Productivity improvements come at a cost. Haskell programs may have to allocate large amounts of memory to carry out operations, whereas a skilled C programmer can, by carefully ordering statements, reduce overhead massively. Speed is also unpredictable, although a Haskell compiler is currently rated as being about half as fast as C on common benchmarks in the Great Language Shootout, but five times faster than Erlang and only narrowly behind C#. These are not good attributes for memory-limited embedded applications. However, a mixture of C and Haskell or Erlang could, potentially, speed development without too much runtime cost by passing complex, less timing-sensitive management code to the functional domain and reserving C for time-critical functions.

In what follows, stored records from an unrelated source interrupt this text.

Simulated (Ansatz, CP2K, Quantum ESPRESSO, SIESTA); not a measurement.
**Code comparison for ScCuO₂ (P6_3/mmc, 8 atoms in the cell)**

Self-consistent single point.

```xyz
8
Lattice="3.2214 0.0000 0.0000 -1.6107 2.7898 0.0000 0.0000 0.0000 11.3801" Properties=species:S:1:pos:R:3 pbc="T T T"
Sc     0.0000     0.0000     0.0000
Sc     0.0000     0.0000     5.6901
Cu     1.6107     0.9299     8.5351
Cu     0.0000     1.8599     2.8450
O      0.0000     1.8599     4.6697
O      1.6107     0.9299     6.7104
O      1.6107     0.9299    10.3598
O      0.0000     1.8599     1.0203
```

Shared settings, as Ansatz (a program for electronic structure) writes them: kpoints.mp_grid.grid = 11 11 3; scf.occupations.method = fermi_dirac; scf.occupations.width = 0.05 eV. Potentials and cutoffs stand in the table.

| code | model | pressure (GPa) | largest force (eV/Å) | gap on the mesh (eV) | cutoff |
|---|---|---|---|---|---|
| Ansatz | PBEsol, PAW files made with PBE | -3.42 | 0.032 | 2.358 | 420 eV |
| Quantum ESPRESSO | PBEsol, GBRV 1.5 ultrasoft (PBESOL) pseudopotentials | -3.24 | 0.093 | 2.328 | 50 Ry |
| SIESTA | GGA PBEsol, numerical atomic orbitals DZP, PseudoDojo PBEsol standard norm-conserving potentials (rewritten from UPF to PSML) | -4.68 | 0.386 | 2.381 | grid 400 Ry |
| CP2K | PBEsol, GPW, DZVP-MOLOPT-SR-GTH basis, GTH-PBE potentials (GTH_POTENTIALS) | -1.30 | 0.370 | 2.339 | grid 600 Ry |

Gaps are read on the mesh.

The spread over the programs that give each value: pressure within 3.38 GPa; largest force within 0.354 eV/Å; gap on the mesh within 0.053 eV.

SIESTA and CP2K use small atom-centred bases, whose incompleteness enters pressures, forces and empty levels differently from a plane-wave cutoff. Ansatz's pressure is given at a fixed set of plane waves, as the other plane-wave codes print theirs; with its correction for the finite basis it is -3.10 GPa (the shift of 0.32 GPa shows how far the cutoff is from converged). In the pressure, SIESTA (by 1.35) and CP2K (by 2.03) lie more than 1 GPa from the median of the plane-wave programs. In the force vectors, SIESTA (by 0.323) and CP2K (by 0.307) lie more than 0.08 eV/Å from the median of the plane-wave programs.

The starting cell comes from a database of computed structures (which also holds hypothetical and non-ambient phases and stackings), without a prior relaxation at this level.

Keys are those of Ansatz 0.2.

However, the Haskell FAQ (haskell.org) reveals the Achilles heel of its approach to programming: 'Haskell is very different from traditional mainstream languages, it's like learning programming anew'.
This is not good news in an environment where time for retraining is rarely available. Despite the productivity improvements promised by other languages, C and its extensions are likely to stay with us for a long time, even if other dialects nibble at the edges.
Erlang code example
This Erlang code fragment shows how a factorial function might be defined, demonstrating the use of recursion. The clause 'when' allows statements to be reordered by the compiler. The '/' after factorial in the -export statement defines how many operands the function takes, in this case 1:
-module(factorialCalc).
-export([factorial/1]).
factorial(0) -> 1;
factorial(N) when N > 0 ->
N * factorial(N - 1).